DNS client

The Domain Name System or DNS client is used to convert domain names into IP addresses and vice-versa. The DNS client configuration is stored in the /etc/resolv.conf file but the /etc/nsswitch.conf contains the parameter hosts which determines the source of DNS information.

The most common value of the hosts parameter in /etc/nsswitch.conf tends to be…

# grep “^hosts:” /etc/nsswitch.conf
hosts: files dns

… but depending on the company’s infrastructure decisions, we might see also 3 more values for the hosts parameter: nis, nisplus and ldap.

The setting above would use /etc/hosts to resolve IP addresses and query the DNS servers only when the hosts file fails to give a match. As a rule of thumb, we should include in /etc/hosts all the names of those internal servers with static IPs that are accessed most often from our host. This avoids unnecessary querying of the DNS servers and speeds up network communications.

The main DNS client file is pretty simple:

# cat /etc/resolv.conf
nameserver 8.8.8.8
nameserver 8.8.4.4
nameserver 178.79.174.162
nameserver 185.10.203.37
nameserver 37.187.0.40
nameserver 192.71.249.249
.
domain bogomips.net
.
search bogomips.net
.
options timeout:3
options attempts:2
options rotate

The nameserver parameter specifies a DNS server that is reachable from the current host. We can list as many as we want.

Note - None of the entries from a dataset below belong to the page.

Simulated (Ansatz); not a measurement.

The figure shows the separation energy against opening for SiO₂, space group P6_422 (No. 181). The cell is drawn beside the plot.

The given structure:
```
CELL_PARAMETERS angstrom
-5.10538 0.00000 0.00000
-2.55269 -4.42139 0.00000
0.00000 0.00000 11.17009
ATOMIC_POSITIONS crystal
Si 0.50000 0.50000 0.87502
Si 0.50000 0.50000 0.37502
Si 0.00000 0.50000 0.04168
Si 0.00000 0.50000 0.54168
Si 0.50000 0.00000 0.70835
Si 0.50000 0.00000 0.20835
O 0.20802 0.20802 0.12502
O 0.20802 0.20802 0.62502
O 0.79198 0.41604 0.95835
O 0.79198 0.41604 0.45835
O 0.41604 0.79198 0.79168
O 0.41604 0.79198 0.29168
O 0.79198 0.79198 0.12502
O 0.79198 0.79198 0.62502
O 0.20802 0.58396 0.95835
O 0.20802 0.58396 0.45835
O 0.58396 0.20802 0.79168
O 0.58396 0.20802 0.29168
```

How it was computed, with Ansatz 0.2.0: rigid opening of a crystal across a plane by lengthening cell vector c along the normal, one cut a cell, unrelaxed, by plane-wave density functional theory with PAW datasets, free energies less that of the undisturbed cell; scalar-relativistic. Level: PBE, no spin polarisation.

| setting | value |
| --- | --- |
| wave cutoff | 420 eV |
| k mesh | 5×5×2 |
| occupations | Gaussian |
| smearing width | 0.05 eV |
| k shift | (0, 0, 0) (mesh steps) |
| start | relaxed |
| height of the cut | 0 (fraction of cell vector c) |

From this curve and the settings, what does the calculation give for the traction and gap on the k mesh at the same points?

The domain parameter states the domain of the current host.

The search parameter lists the domain names to append to those queries with just a hostname without any domain.

The timeout option obviously states the number of seconds the client will wait for a reply before re-
attempting the query on the same or another server.

The attempts option specifies the number of attempts on the same DNS server before switching to another one.

Finally, the rotate option causes the DNS client to use all the listed DNS servers on a round-robin fashion rather than starting always by the first one and down the list.